Kevin... Some of what you say makes sense, some doesn't. You have a lot of fantastic skills. Compared to you and many of the others who frequent these hallowed halls I am an unshod babe in the woods with little to offer those who, at a moments notice, could leap out of an airplane into any environment on earth and survive with naught but a knife, or bare hands if you had to!
At the same time, in my limited and very narrow life, I just happen to have been using, writing, researching, and reporting on computer communications and conferencing systems since 1980! I may not always understand the rationalle behind some of the economics, but I sure as hell know the sociology. What appeal the usenet has or does not have is a value judgement. It doesn't have "chat" built in, but its easy enough to click over to an IRC window or use Yahoo or AOL IM for that. I'm not sure what you mean by "immediate threading". My usnet reader software does much better sub-threading and thread-following than we see here, though in my opinion, flatter is simpler. I turn off the more sophisticated sub-threading capabilities of my reader because its easier (for me) to read messages in simple time sequence.
What the usenet has is <i>user volume</i>. I thought that was what advertisers wanted? Until the advent of web browsers, all publically available on-line services were for-pay. None of them ever had the volume required to attract advertisers. Then someone hit upon an interesting idea... What if you give your service away for free? You get not hundreds or a few thousand users, but tens of thousands, and that is a market advertisers will pay for! So what happened?

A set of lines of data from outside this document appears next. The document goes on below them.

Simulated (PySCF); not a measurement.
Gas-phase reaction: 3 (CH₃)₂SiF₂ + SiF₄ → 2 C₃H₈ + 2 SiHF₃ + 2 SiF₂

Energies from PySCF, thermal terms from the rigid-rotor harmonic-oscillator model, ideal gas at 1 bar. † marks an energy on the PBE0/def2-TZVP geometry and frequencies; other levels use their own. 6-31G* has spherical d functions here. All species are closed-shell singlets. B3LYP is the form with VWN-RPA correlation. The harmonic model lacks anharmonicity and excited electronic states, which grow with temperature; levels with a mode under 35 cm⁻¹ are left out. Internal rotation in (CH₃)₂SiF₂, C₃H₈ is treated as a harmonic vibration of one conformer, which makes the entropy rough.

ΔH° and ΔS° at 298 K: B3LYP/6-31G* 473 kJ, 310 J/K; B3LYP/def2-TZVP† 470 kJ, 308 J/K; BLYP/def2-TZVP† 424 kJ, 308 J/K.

Why isn't BFC paying for itself through its advertising? Why would not advertising plus the subscriptions of people who actually expect to earn money from this market place (the makers and sellers) be enough to cover your expenses and then some? If you have to charge everyone to cover your requirements, then you have a real dilema, because 80% or more of the people who participate (and buy knives from those advertising and posting here) will leave. This is not a threat, it is an observation derived from 20 years of experience with these services! If 80% or more leave, then who will the advertisers be left advertising to? With whom will knife makers be chatting up in friendly ways on the forums? I'll tell you who, other knife makers and sellers only, because they will be the only ones left.
Sure you'll keep (for a while) the real die-hard collectors who buy a knife or more every month, but the vast majority of people here, like me, buy a few knives a year. It takes a lot of us to add up to enough people to be a reasonably sized market that will attract advertisers and knife makers.
If you're going to keep this market place attractive to me and those like me, you've got to give us free access. Make your money by taking a cut from the guy I buy a knife from whose work I saw here in this market! That makes sense. Charging me to get into the market doesn't make sense, because I'll just take my business to other existing free markets (and there are others besides the usenet too). What will happen is that all the sellers will eventually migrate to those markets too because most of the buyers have gone there, at first, mostly to talk which is 99% of what people do here. That is why you can't have an Ebay on the usenet, because other-than-communications services are intrinsic to what Ebay does. That is not the case for BFC. For you, the other-than-communications services are an adjunct, not your central function.
Believe me I feel the pain of your dilema. I'm sure you grew this enterprise in the full expectation that advertising plus fees for direct marketing (sellers) would be all that was needed, and the market would be open to all comers with everybody happy because the buyer doesn't have to pay anything unless he actually buys, and the seller, while he has to pay to be in the market knows that he is going to be surrounded by large volumes of people who all want to buy knives or they wouldn't be here. I guess the magic trick is to find a level of service (your hosting, hardware, software, etc) whose cost is actually covered by those expecting to make money from the enterprise. I'd be happy to help you find that happy medium if I can be of service.
My hat's off to you, and I do wish you luck which ever way you decide to go.